Thursday, August 11, 2011
Nautical Petroleum plc

Nautical announced that the Kraken 9/02b-5 pilot well, located in UKCS North Sea Block 9/2b, has successfully encountered oil in the Heimdal III sandstone interval.

The pilot well was drilled to a total depth of 4,785 feet Measured Depth (MD). The top of the target Heimdal III reservoir was encountered at 4,168 feet MD and the overall sand interval has a gross thickness of 145 feet. The well has exceeded predrill expectations, with a thicker net oil pay than expected. Preliminary log evaluation indicates a calculated net oil pay of 94 feet True Vertical Thickness (TVT), with average porosity of 38% and average oil saturation of 78%. As anticipated, an Oil Water Contact (OWC) was not encountered at this location.

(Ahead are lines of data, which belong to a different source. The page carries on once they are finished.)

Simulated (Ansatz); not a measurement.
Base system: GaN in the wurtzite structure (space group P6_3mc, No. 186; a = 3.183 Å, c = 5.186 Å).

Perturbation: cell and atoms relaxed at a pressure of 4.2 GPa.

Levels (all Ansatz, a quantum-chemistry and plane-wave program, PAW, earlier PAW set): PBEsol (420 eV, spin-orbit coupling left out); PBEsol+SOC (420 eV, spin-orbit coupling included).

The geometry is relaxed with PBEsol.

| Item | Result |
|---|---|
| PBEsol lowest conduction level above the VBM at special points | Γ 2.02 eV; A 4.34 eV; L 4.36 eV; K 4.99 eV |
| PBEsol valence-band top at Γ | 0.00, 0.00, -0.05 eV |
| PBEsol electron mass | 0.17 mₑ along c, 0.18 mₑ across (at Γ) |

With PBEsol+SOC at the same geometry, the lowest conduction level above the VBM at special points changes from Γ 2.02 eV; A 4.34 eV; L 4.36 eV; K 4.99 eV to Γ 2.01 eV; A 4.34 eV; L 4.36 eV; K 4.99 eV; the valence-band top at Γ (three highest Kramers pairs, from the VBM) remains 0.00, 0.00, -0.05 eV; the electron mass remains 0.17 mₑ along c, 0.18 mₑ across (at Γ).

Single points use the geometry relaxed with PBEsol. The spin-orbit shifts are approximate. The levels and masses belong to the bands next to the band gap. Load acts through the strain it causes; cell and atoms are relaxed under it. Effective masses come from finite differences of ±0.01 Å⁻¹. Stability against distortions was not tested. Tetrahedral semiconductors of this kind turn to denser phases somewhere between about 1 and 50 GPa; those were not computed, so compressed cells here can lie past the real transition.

The well was designed to target an area of strong amplitude anomalies interpreted on Coloured Inversion seismic data. The net oil pay encountered correlates with the seismic, providing increased confidence for using these seismic techniques for the selection of locations of development wells.

Following the successful completion of the pilot well, the co-venturers will now commence the drilling of a horizontal sidetrack of up to 600m, which will be completed with a gravel pack and tested using an Electric Submersible Pump (ESP). This activity is expected to take approximately 40 days in total, subject to weather and any operational downtime.

Nautical has a 50% interest in Block 9/2b and is the operator. The other participants are Celtic Oil Limited, a fully owned subsidiary of First Oil Expro Limited (30%) and Canamens Energy North Sea Limited (20%).

Steve Jenkins, Nautical's Chief Executive Officer, commented, "This is an excellent start to the appraisal activity. The well has encountered the thickest net pay in the field to date and has exceeded our pre-drill expectations. We now have five successful penetrations of the main reservoir in the core area of the field. We look forward to commencing the 9/02b-5Z sidetrack, which aims to prove a commercial flow rate on contingent resources of 83 MMbo, net to Nautical."